City looks for community input for West End revitalization project
Published 12:00 am Tuesday, September 20, 2011
By Emily Ford
eford@salisburypost.com
SALISBURY — Leaders want people from all parts of the city, not just the West End, to help determine the best way to revitalize the distressed area.
“It’s going to take the entire community chipping in, lending resources and participating and helping in order for us to truly transform the West End neighborhood,” said Joe Morris, director of Community Planning Services.
The federal government awarded the city and Salisbury Housing Authority $170,000 in March to come up with a plan for the West End neighborhood, including demolishing and rebuilding Civic Park Apartments, a public housing project constructed in 1953 and well-maintained but functionally obsolete.
The money pays for a two-year study, including hiring architects and consultants and engaging the community.

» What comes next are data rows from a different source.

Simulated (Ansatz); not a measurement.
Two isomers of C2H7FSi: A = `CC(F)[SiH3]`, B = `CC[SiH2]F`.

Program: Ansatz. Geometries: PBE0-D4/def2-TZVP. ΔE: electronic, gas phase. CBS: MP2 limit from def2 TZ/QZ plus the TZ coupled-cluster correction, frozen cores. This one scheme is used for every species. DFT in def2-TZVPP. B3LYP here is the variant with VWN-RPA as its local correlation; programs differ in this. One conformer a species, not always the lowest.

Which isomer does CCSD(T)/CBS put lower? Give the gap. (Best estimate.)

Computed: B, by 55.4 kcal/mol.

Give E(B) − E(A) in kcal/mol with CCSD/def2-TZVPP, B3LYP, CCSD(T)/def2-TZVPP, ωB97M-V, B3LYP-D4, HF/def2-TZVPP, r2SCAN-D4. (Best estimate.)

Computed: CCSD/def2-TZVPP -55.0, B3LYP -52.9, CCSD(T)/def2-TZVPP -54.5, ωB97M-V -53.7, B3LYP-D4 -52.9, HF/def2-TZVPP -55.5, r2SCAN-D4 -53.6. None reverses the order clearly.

Salisbury will compete with 16 other cities for up to $30 million in federal grants to implement the ideas. Salisbury was the smallest city to win a 2010 Choice Neighborhoods Planning Grant from the U.S. Department of Housing and Urban Development.
To launch a community dialogue, leaders will host a public forum at 7 p.m. Monday in City Hall.
“The purpose is to bring in not only residents from the West End and Civic Park but from the larger community to come and lend their ideas and provide input to the West End plan,” Morris said.
The city and Salisbury Housing Authority, also will conduct a two-day design charrette Oct. 19 and 20 to research physical changes they will propose for the West End, generally defined as Caldwell Street to Brenner Avenue, bounded by West Innes Street to the north and following Old Plank Road.
“There has been a long history in the neighborhood of leadership within the community,” Morris said.
The West End Community Organization, founded in 1955, is active today, with several members in attendance at the City Council meeting Tuesday. Community members have been vocal in the planning process.
Two groups will guide the transformation planning process — a steering committee made up of community stakeholders and city leaders, and a core committee of staff from the city and Salisbury Housing Authority.
Although the grant allows for two years for planning with a deadline of January 2013, Morris said he hopes to submit Salisbury’s entry by October 2012.
The final product will resemble the city’s master plan for downtown Salisbury.
“It will be a physical plan that shows what we want the neighborhood to look like, and then a number of policies, recommendations and action strategies tied to the plan that can be implemented over time,” Morris said.
The plan will accompany a notebook listing proposed policies in a logical order, he said.
“We need to be very thorough in our analysis and strategic in our implementation,” he said.
As part of the process, the city and housing authority will identify sources of money that could fund the plan if it doesn’t win a federal grant worth millions of dollars. That way, the planning process hasn’t been a waste, it would just take longer to implement.
“The idea is to create a vision and then backfill it with the strategies in order to accomplish it,” Morris said.